If you like bass for rock and blues, I would go for a set of vandersteen 2ce signatures. These sacrifice detail, but give you wonderful instrument weight and coherence. I tried my vt100m2 with the van 3sigs and felt it didn't have the juice to drive them. If you want to spend big money, the van 5's are the way to go. You will need a big room for these, and you will need to biwire.
If you want to listen to vocalists, jazz and soloists and get wonderful low level details at the expense of bass, I would go with a set of audio physic virgo's or avanti's. This is my current setup. These are also nice in that they are all nice looking and little smaller. Email me if you want some virgo's. I will refer you to a friend who MIGHT be selling his. These speakers are very finicky about quality of recording and equipment. Sometimes a little tough to live with for that reason.
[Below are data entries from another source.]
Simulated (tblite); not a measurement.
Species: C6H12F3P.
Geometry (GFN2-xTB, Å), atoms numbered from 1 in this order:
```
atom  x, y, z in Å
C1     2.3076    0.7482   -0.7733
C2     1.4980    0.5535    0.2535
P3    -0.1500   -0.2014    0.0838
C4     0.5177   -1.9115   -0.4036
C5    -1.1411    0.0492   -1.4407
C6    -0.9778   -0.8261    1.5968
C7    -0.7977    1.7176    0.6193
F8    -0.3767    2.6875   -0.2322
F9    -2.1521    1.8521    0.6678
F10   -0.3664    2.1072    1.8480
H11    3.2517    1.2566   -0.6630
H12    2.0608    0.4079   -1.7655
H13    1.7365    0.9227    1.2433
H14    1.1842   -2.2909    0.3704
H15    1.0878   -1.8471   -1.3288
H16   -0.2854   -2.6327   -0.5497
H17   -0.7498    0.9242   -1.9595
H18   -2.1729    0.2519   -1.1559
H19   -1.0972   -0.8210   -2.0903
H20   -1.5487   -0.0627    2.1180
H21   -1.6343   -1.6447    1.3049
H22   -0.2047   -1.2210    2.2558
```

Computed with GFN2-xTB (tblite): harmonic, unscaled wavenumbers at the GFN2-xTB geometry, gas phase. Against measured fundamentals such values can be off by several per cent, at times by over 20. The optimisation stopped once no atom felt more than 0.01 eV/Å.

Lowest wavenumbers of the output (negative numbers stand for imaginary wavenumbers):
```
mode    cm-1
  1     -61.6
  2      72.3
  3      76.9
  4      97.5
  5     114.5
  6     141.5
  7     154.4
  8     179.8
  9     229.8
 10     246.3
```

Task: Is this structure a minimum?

A nice alternative to audio physic is the proac 2.5 (or higher). Reasonably sized and nice looking. These are very natural sounding, similar to a vandersteen but more precise and with a better sense of instrument texture. You will lose some detail but gain some bass and instrument weight over the audio physic. They are more forgiving than the ap. If you like the natural, laidback sound of the scanspeak driver sound, these have it in spades. The shamrock Eire (www.shamrockaudio.com) is another great scanspeak speaker.
If you want to listen to orchestra, go for a set of magnepan 1.6's. Very big. The music will be a little lightweight, but it will have a tremendous sense of scale and placement. This combo WILL eat up tubes. I've never heard anything that comes close for classical orchestral works.